To keep prices of essential commodities under check ahead of the festival season, the Centre on Friday lowered the import duty on wheat to 10 per cent from 25 per cent at present, while that on crude and refined palm oil was brought down by five percentage points each to 7.5 per cent and 10 per cent, respectively.
The import duty on potatoes, too, was brought down to 10 per cent from 30 per cent before. The duty on palm oil has been lowered despite the Centre expecting kharif oilseeds production to rise 40 per cent, raising doubts about the estimates.
Business Standard had reported on September 10 that the Centre was mulling such a move.
Ironically, the import duty on wheat has been cut despite the fact that India harvested 93.50 million tonnes (mt) of wheat in 2015-16, which is 7 mt more than the previous year's. Trade sources said if the Centre had not lowered the import duty, there could have been acute shortage of wheat flour during the coming festival season as flour mills were left with little stock.
During the October-March period, most flour mills in India relied on government stocks to keep their pipelines healthy, but with the government's own stock being just enough to meet the requirement for the public distribution system (PDS), the flour mills had to depend on imported wheat to keep their mills running.
India's wheat stocks, as on September 1, was 24 mt, while 17 mt was required for PDS till March. The stocks had fallen as wheat procurement by state agencies was to the tune of 22.9 mt, much lower than the 28 mt anticipated.
This left it with just 6 mt of stocks at the end of the season, which was less than the buffer and strategic reserves.
Officials said wheat prices in the open market would soften by Rs 100-150 per quintal because of the latest decision. At present, wheat in south India was being quoted at Rs 2,050 a quintal, while that in the northern parts of the country was selling at Rs 1,800 a quintal.
Already, private traders had imported 1.5-2 mt of wheat before the duty was lowered, but now the total imports would go up to 3-5 mt.
Hailing the decision, Roller Flour Millers Federation of India's secretary, Veena Sharma, said: "This will improve the supply and check price rise."
According to data from the Union consumer affairs ministry, wheat prices in the retail markets of many cities across the country have risen Rs 1-2 a kg in the past two months, while wheat flour rates have moved up by Rs 2-3 a kg.
The Centre in June had extended the 25 per cent import duty on wheat for an unspecified period, but since then, prices have only moved upwards, compelling it to have a relook on the duties.
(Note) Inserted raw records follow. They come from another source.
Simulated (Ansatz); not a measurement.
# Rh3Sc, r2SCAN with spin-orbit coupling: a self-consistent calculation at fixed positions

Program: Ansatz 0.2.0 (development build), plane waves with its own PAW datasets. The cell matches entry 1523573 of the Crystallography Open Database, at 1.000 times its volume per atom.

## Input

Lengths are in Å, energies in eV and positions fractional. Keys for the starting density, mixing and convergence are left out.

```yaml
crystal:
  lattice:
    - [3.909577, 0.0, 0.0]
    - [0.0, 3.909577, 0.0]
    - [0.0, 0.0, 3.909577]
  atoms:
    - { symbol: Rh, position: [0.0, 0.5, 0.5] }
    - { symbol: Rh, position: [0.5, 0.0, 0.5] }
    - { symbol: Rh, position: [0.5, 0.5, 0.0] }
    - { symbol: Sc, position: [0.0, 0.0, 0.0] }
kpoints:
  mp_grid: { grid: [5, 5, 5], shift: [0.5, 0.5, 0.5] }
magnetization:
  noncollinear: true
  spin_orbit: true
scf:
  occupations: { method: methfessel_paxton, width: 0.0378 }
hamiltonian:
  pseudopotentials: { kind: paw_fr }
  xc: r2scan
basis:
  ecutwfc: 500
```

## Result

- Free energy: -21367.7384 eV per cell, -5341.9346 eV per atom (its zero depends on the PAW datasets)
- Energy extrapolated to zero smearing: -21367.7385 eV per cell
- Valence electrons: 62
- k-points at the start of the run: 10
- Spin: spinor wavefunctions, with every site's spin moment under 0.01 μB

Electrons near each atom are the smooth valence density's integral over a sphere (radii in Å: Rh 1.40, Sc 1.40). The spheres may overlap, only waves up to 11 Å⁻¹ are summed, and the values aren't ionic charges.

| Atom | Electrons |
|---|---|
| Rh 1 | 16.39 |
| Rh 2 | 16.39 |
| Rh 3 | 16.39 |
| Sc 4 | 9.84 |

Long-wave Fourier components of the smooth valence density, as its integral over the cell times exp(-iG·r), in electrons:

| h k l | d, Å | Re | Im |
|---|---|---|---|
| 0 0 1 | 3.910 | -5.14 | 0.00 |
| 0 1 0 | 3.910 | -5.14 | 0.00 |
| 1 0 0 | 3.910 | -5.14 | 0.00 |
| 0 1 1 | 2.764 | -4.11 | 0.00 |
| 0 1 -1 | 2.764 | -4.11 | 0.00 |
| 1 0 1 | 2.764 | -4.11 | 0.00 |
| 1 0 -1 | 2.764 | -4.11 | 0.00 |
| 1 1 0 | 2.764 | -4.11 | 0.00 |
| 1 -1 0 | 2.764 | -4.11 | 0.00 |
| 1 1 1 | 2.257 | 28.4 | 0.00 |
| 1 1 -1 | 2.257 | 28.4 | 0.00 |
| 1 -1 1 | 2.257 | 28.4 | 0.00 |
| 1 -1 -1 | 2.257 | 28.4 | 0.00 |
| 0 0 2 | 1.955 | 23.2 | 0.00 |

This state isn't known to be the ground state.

Concerned over rising retail prices amid a production shortfall, the government reduced the import duty on potatoes to improve domestic availability. According to official data, potato output has declined nine per cent to 43.7 mt in the 2015-16 crop year (July-June) compared with 48 mt last year.
In case of edible oil, officials said the retail price of edible oil has shown a rising trend in the past few months because of a surge in global markets.
The landed price of crude palm oil in Mumbai between August 2 and September 2 has risen 45-52 per cent, while that of refined palm oil has gone up by 37-40 per cent. Imported soy oil rates have moved up by 16 per cent during this period.
In the domestic market, packaged soy oil rates have increased Rs 5-7 a kg in the past two months, while that of packaged groundnut oil has become costlier by Rs 5-10 a kg. Packaged palm oil and mustard oil, too, has become dearer by Rs 5-15 a kg during this period in most cities across the country.
Edible oil industry body, Solvent Extractors' Association (SEA) opposed the import duty cut on refined palm oil.
"Edible oil is not contributing to inflation. However, if the government was so much concerned, it should have reduced import duty only on crude palm oil and not refined palm oil," said B V Mehta, executive director of SEA.
He said higher duty difference between crude and refined palm oil would have encouraged domestic refining.
India is heavily dependent on import of cooking oils and is all set to import A record 15 mt in the current 2015-16 oil year ending October.